The hottest stop on the presidential campaign trail is the GM picket line

The hottest stop on the presidential campaign trail is the GM picket line

US 2020 Democratic presidential hopeful Sen. Elizabeth Warren joins members of the United Auto Workers as they picket outside of General Motors Detroit-Hamtramck Assembly in Detroit, Michigan, on September 22, 2019. | Jeff Kowalsky/AFP/Getty Images

2020 Democrats are going all out for the blue-collar vote.

The General Motors picket line is a hot campaign stop these days.

Several presidential front-runners have stopped by, or are planning to stop by, one of the 53 GM factories where autoworkers are on strike for the second week in a row.

Nearly 50,000 employees stopped working after contract negotiations broke down last week between GM and the United Automobile Workers union. Employees want the company to restore generous pay and benefits that were cut during the Great Recession. GM executives don’t want to do that at a time when economists are warning about another potential recession.

Meanwhile, Democrats vying for the White House have picked sides — and they’re with workers.

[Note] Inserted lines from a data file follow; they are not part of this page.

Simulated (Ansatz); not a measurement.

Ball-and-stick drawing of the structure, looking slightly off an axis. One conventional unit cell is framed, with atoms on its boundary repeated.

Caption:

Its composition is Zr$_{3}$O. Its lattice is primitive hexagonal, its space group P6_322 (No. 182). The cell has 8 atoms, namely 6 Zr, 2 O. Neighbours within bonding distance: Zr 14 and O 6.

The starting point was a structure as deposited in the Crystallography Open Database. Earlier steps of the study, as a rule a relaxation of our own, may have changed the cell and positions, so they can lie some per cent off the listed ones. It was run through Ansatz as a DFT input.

Amy Klobuchar was the first to meet with GM employees. She brought workers doughnuts Thursday as they picketed outside a factory in Detroit, where they build Cadillacs and Chevys.

On Sunday, Elizabeth Warren blasted the automaker when she joined a picket line at the same Detroit factory.

“GM is demonstrating that it has no loyalty to the workers of America or the people of America,” she said, according to the New York Times. “Their only loyalty is to their own bottom line. And if they can save a nickel by moving a job to Mexico or to Asia or to anywhere else on this planet, they will do it.”

In Kansas City, Kansas, that same day, Joe Biden was speaking to GM workers who build the Chevy Malibu and the Cadillac XT4.

“We didn’t bail out GM, [United Automobile Workers] bailed out GM,” Biden told the crowd. “You gave up more than anybody.”

On Wednesday, Bernie Sanders plans meet with GM workers in Detroit.

These campaign stops are just the latest example of Democrats trying to outdo each other to win the blue-collar vote. Candidates vying for the White House know that union support (and endorsements) are crucial to their success, and they’ve been working hard to show their support for striking fast-food workers, supermarket employees and now, autoworkers. The GM strike, in particular, gives Democrats a unique opportunity to reach disillusioned Trump voters.

Picket lines give candidates a captive audience

It’s not just striking autoworkers who got attention from Democrats this week. On Saturday, Sen. Kamala Harris marched with striking McDonald’s workers in Iowa, and Julián Castro has previously rallied with the cooks and cashiers there, too.

Democrats have long focused their campaigns on working-class voters, particularly unionized workers, who are the most likely to go to the polls. But in the 2020 race so far, candidates are doing more than just visiting union halls. They’re making a dramatic show of joining in the demonstrations, actively siding with workers while railing against corporate America.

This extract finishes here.